Creators and readers spend more than 23 billion minutes per month scrolling through Wattpad content: big numbers in an economy where attention is at a premium. It’s also become a key source of entertainment industry IP. One of the hottest series on Netflix this month, Through My Window, was adapted from Adriana Godoy’s blockbuster Wattpad series, and over 1500 stories from the platform have been developed into popular, award-winning content by studios including ViacomCBS International Studios, Sony Pictures Television, SYF, Canada’s CBC and others around the globe.

Today Wattpad CEO and co-founder Allen Lau is unveiling the next stage of the company’s “Grand Plan,” laying out its strategy for systematically developing user-generated content (UGC) into high-value media properties, books, games and more. That’s an inversion of the typical Hollywood top-down decision-making model and a potentially exciting step forward for the creator economy.

The company believes it has an edge over other platforms because of its massive global scale and vast trove of community data, including granular metrics about what makes content popular with fans, and hundreds of millions of comments from its community members. Moving forward, Wattpad plans to employ machine learning to discover more great content and help partners across the media industry adapt those properties in ways that maximize their appeal to new and existing fans.

“When writers adapt a written work into a movie or television show, they typically have to cut 80 percent of the content,” said Lau in an exclusive interview. “How would a writer know which parts are the most important to fans? That’s where our investment [and precise metrics] really help. We can tell the screenwriter to keep chapters 5, 7 and the first two paragraphs of chapter 8, because those are the parts that draw strong emotional comments from our readers.”

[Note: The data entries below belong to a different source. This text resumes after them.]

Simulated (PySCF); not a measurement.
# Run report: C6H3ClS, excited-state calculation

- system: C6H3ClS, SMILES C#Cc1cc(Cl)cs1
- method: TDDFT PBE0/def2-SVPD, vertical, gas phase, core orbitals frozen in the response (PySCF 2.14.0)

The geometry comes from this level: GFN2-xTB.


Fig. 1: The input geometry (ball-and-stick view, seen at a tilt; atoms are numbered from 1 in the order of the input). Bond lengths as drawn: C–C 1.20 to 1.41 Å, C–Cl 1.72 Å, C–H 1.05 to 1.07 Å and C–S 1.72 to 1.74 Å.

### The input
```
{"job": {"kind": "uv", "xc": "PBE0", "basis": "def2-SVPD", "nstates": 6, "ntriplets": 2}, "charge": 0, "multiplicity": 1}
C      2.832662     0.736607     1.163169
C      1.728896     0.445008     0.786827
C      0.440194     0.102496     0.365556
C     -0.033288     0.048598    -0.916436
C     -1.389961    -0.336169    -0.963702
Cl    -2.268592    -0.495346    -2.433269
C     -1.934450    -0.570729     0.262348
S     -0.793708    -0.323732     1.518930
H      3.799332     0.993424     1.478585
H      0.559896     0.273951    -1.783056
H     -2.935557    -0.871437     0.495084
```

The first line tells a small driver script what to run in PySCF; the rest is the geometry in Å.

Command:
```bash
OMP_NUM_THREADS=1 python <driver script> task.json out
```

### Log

“Hollywood is a business making big bets based on gut instinct,” wrote Lau in his Grand Plan. “Our approach means making better bets based on data. We’ve already proved to the entertainment industry that great content is only one half of the equation - connection matters just as much. Wattpad uses built-in fandoms and data to drastically increase the success rate of adaptations.”

Lau says Wattpad has found a natural media partner in Netflix, another company with a data-driven approach to storytelling. But the company is also taking its storytelling destiny into its own hands. The Wattpad Webtoon Studio, a Wattpad asset that got supercharged with a $100 million financial commitment through the Naver acquisition, has more than 100 TV and film projects in development or production with partners on five continents.

In addition, Lau said the combination with Webtoon opens up opportunities for even more media opportunities in comics, animation, audio-based storytelling, games and immersive experiences. “We knew about Webtoon, of course,” he said, “but once we were brought together, I was amazed at how we were pursuing identical strategies.”

Both companies rely heavily on content developed by users in a community culture designed to be safe and supportive of young creators finding their voice. Both have based their platforms on advanced machine learning and metadata analysis to build up the fanbase for promising work, and accelerate the development and promotion of popular content to the vast global audience. Both companies also emphasize generous terms to make sure creators can monetize their work, both on the platform and through other channels including publishing, media and licensing. Webtoon was the source of the recent hit Netflix series “All of Us Are Dead.”

“There will be multiple avenues for creators to earn from the stories and fandoms they’ve built on Wattpad,” wrote Lau in the Grand Plan. “We will help them succeed by offering unique and meaningful opportunities writers won’t be able to find on any other platform.” These potentially include opportunities in the emerging Web3 space, including the metaverse and NFTs, if they help creators maximize the earning potential of their stories.

In the midst of all this growth, Lau is adamant that we should not use the P-word in describing the company’s ambitious plans. “This is not a pivot,” he said. “We have actually stayed very true to our original mission. On day one, our goal was to enable people to read and write on a mobile phone, and that’s what we still do. We’ve just built and expanded on that base.”

The plan sums up the company’s future goals as “We find great stories, we build love for those stories, we help storytellers monetize that love in as many innovative ways as possible.”

Can they keep up the momentum amid all the buzz and competitors looking to replicate their model? It will surely make a great story.